October 23, 2015 | Interim report

Solid underlying results – taking a leadership position in Europe

JULY – SEPTEMBER 2015                                                                                                                                    

  • Net sales: SEK 2,024.3 million (2,000.1)
  • EBITA excl. extraordinary expenses: SEK 138.8 million (155.2); margin: 6.9 per cent (7.8)
  • EBITA: SEK 108.5 million (155.2); margin 5.4 per cent (7.8)
  • Operating profit: SEK 94.4 million (143.2); margin 4.7 per cent (7.2)
  • Profit after tax: SEK 61.4 million (92.3); earnings per share: SEK 0.64 (1.02)


  • Net sales: SEK 7,038.9 million (6,659.1)
  • EBITA excl. extraordinary expenses: SEK 600.7 million (559.3); margin: 8.5 per cent (8.4)
  • EBITA: SEK 540.7 million (548.0); margin: 7.7 per cent (8.2)
  • Operating profit: SEK 501.4 million (510.4); margin: 7.1 per cent (7.7)
  • Profit after tax: SEK 353.7 million (334.8); earnings per share: SEK 3.81 (3.78)
  • Net debt: SEK 1,741.1 million (1,703.8); net debt/EBITDA: 1.8 times (1.9)

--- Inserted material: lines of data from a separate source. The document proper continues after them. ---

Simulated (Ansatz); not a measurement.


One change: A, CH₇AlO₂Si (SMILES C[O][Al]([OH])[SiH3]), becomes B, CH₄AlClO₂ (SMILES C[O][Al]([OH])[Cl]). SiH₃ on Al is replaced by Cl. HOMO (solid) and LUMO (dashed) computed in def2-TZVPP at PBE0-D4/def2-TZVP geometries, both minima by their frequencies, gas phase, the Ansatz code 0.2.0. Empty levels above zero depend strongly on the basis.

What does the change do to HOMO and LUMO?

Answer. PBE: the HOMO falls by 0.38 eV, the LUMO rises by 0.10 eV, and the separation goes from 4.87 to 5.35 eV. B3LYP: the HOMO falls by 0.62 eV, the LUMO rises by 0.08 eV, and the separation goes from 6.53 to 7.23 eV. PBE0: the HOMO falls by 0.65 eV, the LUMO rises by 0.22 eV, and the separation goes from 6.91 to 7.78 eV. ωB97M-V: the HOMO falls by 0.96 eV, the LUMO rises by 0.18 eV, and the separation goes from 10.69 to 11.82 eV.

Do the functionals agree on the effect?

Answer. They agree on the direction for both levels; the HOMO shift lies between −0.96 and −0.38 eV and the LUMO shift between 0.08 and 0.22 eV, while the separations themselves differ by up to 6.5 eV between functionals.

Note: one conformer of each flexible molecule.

Comments from President and CEO Tomas Carlsson:

  • Sweco has acquired the Dutch company Grontmij (with around 6,000 employees), creating Europe’s leading engineering and architecture consultancy with sales of approximately SEK 15.2 billion and approximately 14,500 employees. Grontmij became part of Sweco on 1 October and integration is proceeding according to plan. Sweco held 97.36% of all Grontmij shares at the close of the reporting period and will implement a compulsory redemption of the remaining shares.
  • Sweco Sweden continues to improve its results, while earnings for Sweco Finland are once again on a good level after a weak Q2. Overall results for the quarter were impacted primarily by extraordinary expenses related to the Grontmij acquisition and by lower earnings in Norway. Grontmij’s accounts will be consolidated into Sweco as of the fourth quarter.
  • The market is stable overall, although stability is uneven among our our submarkets. The Swedish market is good, with positive development within infrastructure and the construction and real estate sector. The Norwegian market is undergoing change due to the low price of oil, but is stabilised by public investments. The Central European and Finnish markets have stabilised.